What is your philosophy?
Our goal is to provide a end-to-end web scraping service that allows our clients to focus on their business model. Since the Internet is evolving so rapidly and the means to secure the information being volatile, a company would need to worry about hiring individuals, writing scripts, purchasing generic software and learn how to use and configure the web scraping software almost monthly.
Do I have to install anything on my servers or configure anything?
No. All of our web scraping programs run from our data centers. Our experienced team programmers find and script the best way to crawl and scrape data from the site. All you have to do is give us the targeted website and we'll get you the data.
Another programming company told me that scraping website abc.com is impossible because of varies reasons, can you do it?
We'd sure like to try. Much of our business comes from clients that have been turned away by other programming companies for various reasons. If we can't extract it, there is never a charge to you. It is a rare occasion that we have not been able to harvest the data from a targeted website.
We have dozens of sites we need scraped. Can you handle projects that large?
Yes. Though a majority of our clients require us to scrape one or two websites or limited amounts of data, but our technology, infrastructure, and team are built to scale for enterprise projects. A few of our projects have required us to scrape 100+ websites and over 40 million records.
How are the web scraping costs determined?Costs are determined on scope and frequency of data, volume of data and complexity of target website. There is no setup fee or any other hidden charges other than what will be quoted.
After I give you a site, how long does it take to get the data?
In most cases, we will have setup the scraper in 2-3 business days and data being available the next business day. For complex sites or sites with a large amount of data, it could take upto a week to scrape the data.
How frequently can you provide me with the data?
The frequency depends upon underlying structure of the target website. Some responsive sites allow us to read over 200,000 pages / day while others no more than few thousand / day. We would need to review the project before we can reach a definite conclusion.
What are the various formats in which you can deliver the data to me? And how?
We are able to deliver the scraped data in any format that is needed, such as MS Access, MS-SQL backup file, Microsoft Excel, CSV (Comma / Tab Separated) file, XML, MySQL script etc.
We can send you files through e-mail for small amounts of data (less than 10MB), or make them available on our FTP servers or push them to an FTP server you specify.

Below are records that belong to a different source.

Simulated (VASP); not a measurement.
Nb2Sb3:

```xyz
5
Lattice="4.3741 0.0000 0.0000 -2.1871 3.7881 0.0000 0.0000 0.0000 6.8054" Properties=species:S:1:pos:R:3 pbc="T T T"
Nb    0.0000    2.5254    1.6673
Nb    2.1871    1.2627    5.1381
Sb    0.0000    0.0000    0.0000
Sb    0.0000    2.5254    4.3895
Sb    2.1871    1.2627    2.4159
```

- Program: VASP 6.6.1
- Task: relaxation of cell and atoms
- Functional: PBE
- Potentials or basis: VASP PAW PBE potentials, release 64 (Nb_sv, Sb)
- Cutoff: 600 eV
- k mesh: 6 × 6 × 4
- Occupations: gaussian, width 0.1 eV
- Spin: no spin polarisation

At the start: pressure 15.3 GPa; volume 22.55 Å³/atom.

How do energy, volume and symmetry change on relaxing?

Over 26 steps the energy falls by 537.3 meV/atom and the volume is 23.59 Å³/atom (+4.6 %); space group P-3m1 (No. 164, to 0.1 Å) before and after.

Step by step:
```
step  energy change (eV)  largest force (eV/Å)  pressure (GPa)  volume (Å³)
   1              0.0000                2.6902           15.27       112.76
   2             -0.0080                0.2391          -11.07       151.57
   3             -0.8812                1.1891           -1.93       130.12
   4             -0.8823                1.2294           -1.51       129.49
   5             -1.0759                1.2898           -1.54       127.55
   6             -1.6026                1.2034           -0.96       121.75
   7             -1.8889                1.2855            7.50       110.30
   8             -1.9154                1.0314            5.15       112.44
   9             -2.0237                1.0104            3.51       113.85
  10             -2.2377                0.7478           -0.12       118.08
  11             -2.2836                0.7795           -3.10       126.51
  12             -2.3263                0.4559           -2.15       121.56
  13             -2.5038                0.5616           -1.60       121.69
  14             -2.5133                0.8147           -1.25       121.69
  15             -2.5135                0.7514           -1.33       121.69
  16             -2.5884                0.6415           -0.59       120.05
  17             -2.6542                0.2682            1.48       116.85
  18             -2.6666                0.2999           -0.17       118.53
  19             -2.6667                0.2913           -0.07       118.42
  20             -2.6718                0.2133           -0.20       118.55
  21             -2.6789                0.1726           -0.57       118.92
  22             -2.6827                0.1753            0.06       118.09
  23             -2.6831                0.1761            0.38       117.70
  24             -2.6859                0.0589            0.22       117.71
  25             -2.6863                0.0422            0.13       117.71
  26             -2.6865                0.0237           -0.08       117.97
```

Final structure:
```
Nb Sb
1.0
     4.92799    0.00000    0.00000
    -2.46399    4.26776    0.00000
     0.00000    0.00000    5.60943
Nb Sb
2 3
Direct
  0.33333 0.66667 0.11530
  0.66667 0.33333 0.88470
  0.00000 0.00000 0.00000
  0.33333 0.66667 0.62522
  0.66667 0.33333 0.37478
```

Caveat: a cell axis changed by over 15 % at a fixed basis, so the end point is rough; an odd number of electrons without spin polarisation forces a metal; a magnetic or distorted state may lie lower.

Can a website block scraping?
Yes a website can block scraping. There are a number of ways scraping can be blocked, such as adding image verification (CAPTCHA) system before results are displayed or blocking the IP Addresses from which requests are coming, by monitoring traffic etc.
Can you get around blocking?
Yes, we can get around blocking. We've been improving the core technology for more than six years and have learned to overcome many issues that most newer and off-the-shelf solutions have not.
Can you scrape non-English websites?
Yes. We have scraped Spanish, Chinese, German, and other non-English sites as well.
Are you able to scrape the comparison shopping engines (CSEs) such as Google product search?
Yes. We have scraped similar sites for a few of our clients.
Do you have limits on the types of sites/data that you will collect?
We will not consider any projects that target websites related to gambling, lottery, pornography or have otherwise "adult content", or illegal content. We reserve the right to refuse any scraping project at any time.
Is there any difference between Data Extraction, Web Scraping, Web Harvesting, Data Mining etc.?
When referenced in context of automation of the task - manual copy paste of information from a website, they are all the same. Web scraping involves simulating a human web browsing using computer software.
Is Web scraping legal?
When it comes to web scraping public information, then there definitely is no legal issue behind it. There is nothing illegal about grabbing the exchange rates from remote sites or scraping thousands and even millions of documents, movie files, and PDFs from other sites. Some websites, however, limit web scraping by mentioning it within their terms of use. But to this day, the legality of web scraping remains ambiguous. Danish Maritime and Commercial Court (Copenhagen) has found that web scraping is not in conflict with the database directive of the European Union. Within the United States, many cases of web scraping have been dismissed. However, in 2008, an Irish airline filed a suit against a website that was web scraping its ticket availability information to sell tickets. Courts are yet to release a verdict in this case.